Los Angeles County sheriff’s personnel would assume a greater role in the processing and deportation of illegal immigrants identified in the jails under a newly proposed agreement with the federal government, placing an “inordinate strain” on the department, according to a report released Thursday.
The Sheriff’s Department signed an agreement with U.S. Immigration and Customs Enforcement in 2005 authorizing its custody assistants to check the immigration status of foreign-born inmates and turn them over to the federal government if appropriate.
The new agreement proposed by ICE would require those same assistants to complete all of the required paperwork to process illegal immigrants for possible deportation, according to the report prepared by Merrick Bobb, a special counsel to the Los Angeles County Board of Supervisors.
The degree to which the proposed agreement turns the Sheriff’s Department into the “primary enforcer of federal immigration law is indeed breathtaking,” Bobb wrote in the nearly 50-page report. In addition, the county would not be reimbursed for the extra work, Bobb wrote.
The added responsibilities would require that the custody assistants begin the screening process before inmates are convicted, rather than after conviction, contrary to the supervisors’ original direction to the Sheriff’s Department, Bobb said.
Between 2005 and last month, more than 37,000 foreign-born inmates have been interviewed. Roughly 44% have been turned over to immigration authorities.
Sheriff’s Capt. Gerald Cooper said that the department is still negotiating with the federal government but that there are concerns over whether the new responsibilities would be in line with what the supervisors wanted. The department plans to take the agreement to the board soon, he said.
“It would change what our duties are,” he said. “We have problems with it and we are trying to resolve those.”
Cooper said, however, that he hopes the screening will continue. “We think it’s an important and valuable program,” he said.
Supervisor Mike Antonovich wants to make sure the custody assistants will not be required to do significantly more work, said his deputy, Anna Pembedjian. But Antonovich believes that the county and U.S. Immigration and Customs Enforcement will be able to come to an agreement, she said.
The jail screening is important, Pembedjian said, both to protect public safety and save taxpayers’ money.
“To the extent we have individuals committing crimes and being released back out into the community, we have an obligation to assist ICE in the proper processing of those individuals,” she said.
But immigrant rights advocates raised concerns about whether the Sheriff’s Department should be doing immigration screening at all.
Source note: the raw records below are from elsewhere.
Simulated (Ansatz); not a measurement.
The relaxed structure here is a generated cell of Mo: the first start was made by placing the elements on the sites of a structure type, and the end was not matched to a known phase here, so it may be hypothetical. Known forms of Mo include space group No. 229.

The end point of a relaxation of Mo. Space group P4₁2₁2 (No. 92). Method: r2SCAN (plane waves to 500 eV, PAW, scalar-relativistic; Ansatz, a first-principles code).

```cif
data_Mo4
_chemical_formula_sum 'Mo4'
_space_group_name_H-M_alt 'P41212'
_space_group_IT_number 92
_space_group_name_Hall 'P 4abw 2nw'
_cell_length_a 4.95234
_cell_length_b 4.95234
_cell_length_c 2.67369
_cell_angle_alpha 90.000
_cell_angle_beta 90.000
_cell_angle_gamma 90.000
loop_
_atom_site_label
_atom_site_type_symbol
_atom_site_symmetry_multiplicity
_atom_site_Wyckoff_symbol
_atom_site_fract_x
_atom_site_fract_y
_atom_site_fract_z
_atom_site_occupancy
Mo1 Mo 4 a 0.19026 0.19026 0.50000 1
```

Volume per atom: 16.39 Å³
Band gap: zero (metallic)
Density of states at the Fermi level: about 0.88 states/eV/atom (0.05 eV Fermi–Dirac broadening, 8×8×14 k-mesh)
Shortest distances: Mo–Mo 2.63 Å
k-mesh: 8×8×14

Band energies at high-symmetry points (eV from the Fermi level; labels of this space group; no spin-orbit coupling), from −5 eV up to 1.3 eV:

“Immigration law enforcement should remain the purview of the federal government,” said Chris Newman of the Los Angeles-based National Day Laborer Organizing Network. “The report is a warning sign that the Sheriff’s Department’s goals of protecting all county residents regardless of immigration status will be undermined by continued participation in the program.”
Bobb’s study reported that more than a quarter of the inmates transferred from the jail into immigration custody from July 2008 to June 2009 had been charged with minor crimes, such as displaying false identification or disorderly conduct. Some of those inmates may have more serious prior criminal records.